Trebuchet Toss

This lesson focuses on trebuchet design. Teams of students construct trebuchets from everyday materials. They then test their trebuchets to determine the farthest distance they can hit a target with a marshmallow projectile.

  • Design and build a trebuchet  
  • Test and refine their designs 
  • Communicate their design process and results 

Age Levels: 12-18

Lesson Plan Overview

Build Materials (For each team)

Required Materials

  • Counterweight (metal washers, rocks, coins, marbles)

Materials Optional for Build/Trading/Table of Possibilities

  • Plastic drinking straws

  • Pencils/popsicle sticks/wooden dowels

  • Cardboard sheets

  • Rubber bands

  • Toothpicks

  • Paperclips or craft wire

  • String

  • Small pieces of cloth or sheets of paper

Testing Materials

  • Meter stick or measuring tape

  • Mini marshmallows

  • Pie tin or Paper plate

TESTING MATERIALS AND PROCESS

Materials

  • Meter stick or measuring tape
  • Mini marshmallows
  • Pie tin or Paper plate

Process

  • Each team tests their trebuchet by launching a marshmallow toward a pie tin placed several feet away. The goal is to launch the marshmallow as far a distance as possible to land on the pie tin target. 
  • Each team should record the distance their marshmallow travels and how far it lands from the target (accuracy).

REAL WORLD APPLICATIONS

Embed following files (images available, if needed):

Did you ever wonder how a trebuchet works? A high school student and a mechanical engineer tell you how. (Video 2:35)

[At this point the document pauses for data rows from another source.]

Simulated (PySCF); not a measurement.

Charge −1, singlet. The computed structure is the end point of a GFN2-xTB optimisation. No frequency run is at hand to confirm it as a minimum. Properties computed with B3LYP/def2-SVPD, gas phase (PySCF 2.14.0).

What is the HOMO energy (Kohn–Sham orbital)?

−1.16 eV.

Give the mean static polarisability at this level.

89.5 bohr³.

Source: National Geographic Kids YouTube Channel

Trebuchets are “gravity powered” throwing devices made up of several simple machines. In fact, all six simple machines (lever, pulley, wheel and axle, inclined plane, screw, and wedge) can be used in trebuchet design. Learn more about simple machines. (Video 4:08)

Source: Design Squad Global YouTube Channel

Watch as the largest trebuchet in continental Europe launches for the first time. (Video 6:17)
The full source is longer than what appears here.